Hagan asks for audit of Mahoning courts


Published: Thu, October 18, 2012 @ 12:08 a.m.
inline tease photo
Photo

Hagan

By Peter H. Milliken

milliken@vindy.com

YOUNGSTOWN

State Rep. Robert F. Hagan is asking the state auditor’s office to audit the lower courts in Mahoning County and project cost savings to be achieved by consolidation of those courts.

Hagan, of Youngstown, D-60th, however, is not specific as to what proposed new number of judges and court locations he wants the auditor to use in making comparisons to the present system.

The current system is “outmoded and overly expensive,” Hagan wrote in a letter to Ohio Auditor Dave Yost.

Ohio Chief Justice Maureen O’Connor and the National Center for State Courts have said the county’s lower courts should be reconfigured to use tax dollars more efficiently, Hagan told the auditor.

The lower courts consist of municipal courts in Youngstown, Campbell and Struthers and county courts in Austintown, Boardman, Canfield and Sebring.

Youngstown has three full-time municipal judge seats, one of which is vacant, and all the other court locations each have just one part-time judge.

Youngstown’s declining population and its municipal court’s declining caseload make it “difficult to justify continuation of the current system when a reconfigured one could serve the community just as well,” Hagan wrote.

“This is not something we would do for this purpose,” Carrie Bartunek, the state auditor’s press secretary, said of Hagan’s proposal.

Under the Ohio Constitution, the state Supreme Court is responsible for the structure and operation of the state’s court system, she added.

The court’s chief justice could ask the auditor’s office to do a performance audit of the county’s lower courts to analyze the potential for cost savings and efficiencies in the current system, but such an audit would not be done for the specific purpose of consolidation or restruc-turing, Bartunek said.

The NCSC study, which was performed for the Mahoning County Bar Association, did not provide specific estimates of cost savings consolidation might achieve. The association is setting up a committee to study the NCSC recommendations.

“Knowing how much taxpayer money could be saved through a reconfiguration of the court system would be a tremendous aid and help move the process forward,” Hagan said.

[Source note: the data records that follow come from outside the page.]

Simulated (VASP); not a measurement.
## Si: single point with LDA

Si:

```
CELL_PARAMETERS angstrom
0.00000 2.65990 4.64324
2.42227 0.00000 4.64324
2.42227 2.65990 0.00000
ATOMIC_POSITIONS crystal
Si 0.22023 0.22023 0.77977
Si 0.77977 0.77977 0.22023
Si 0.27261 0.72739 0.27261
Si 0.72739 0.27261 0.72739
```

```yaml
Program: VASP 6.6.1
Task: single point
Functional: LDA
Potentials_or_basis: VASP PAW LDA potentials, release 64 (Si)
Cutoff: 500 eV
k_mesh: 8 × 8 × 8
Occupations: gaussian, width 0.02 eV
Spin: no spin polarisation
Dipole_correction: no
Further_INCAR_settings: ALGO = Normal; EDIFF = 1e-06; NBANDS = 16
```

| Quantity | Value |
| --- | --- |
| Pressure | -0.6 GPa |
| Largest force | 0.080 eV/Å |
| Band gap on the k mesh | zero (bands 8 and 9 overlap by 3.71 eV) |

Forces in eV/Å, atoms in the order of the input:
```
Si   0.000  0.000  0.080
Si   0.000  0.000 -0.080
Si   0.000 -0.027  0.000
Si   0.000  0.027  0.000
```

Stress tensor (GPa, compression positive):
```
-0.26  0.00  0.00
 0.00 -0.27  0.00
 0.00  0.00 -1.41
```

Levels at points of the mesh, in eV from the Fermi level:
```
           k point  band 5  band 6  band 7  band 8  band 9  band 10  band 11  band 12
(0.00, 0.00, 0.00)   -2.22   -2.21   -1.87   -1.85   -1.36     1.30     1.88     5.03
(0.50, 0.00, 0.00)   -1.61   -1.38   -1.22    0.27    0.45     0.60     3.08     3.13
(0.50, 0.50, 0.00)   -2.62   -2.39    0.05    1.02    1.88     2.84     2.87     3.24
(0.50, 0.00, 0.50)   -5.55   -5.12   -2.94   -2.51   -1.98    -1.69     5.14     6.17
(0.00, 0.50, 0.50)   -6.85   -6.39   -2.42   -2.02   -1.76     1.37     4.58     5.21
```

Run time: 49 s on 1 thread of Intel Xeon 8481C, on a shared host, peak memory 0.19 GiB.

The county bar association favors an audit, but believes it would be more helpful after an overall consolidation plan is established, said Atty. Shirley J. Christian, bar association president. “That would permit a cost comparison between the plan and existing structures,” she noted.

Atty. David Betras, chairman of the Mahoning County Democratic Party, said he welcomes “any studies to help the taxpayers of Mahoning County deliver governmental services at lower costs.”

The county’s lower court system was designed in the 1950s and 1960s, when Youngstown’s population was more than double its current level and the suburban populations hadn’t yet grown to their current levels, Betras noted.

“The new normal for all governments in the coming years is doing more with less,” Betras said. “If current governmental systems can’t deliver this new normal, then we have to change them,” he added.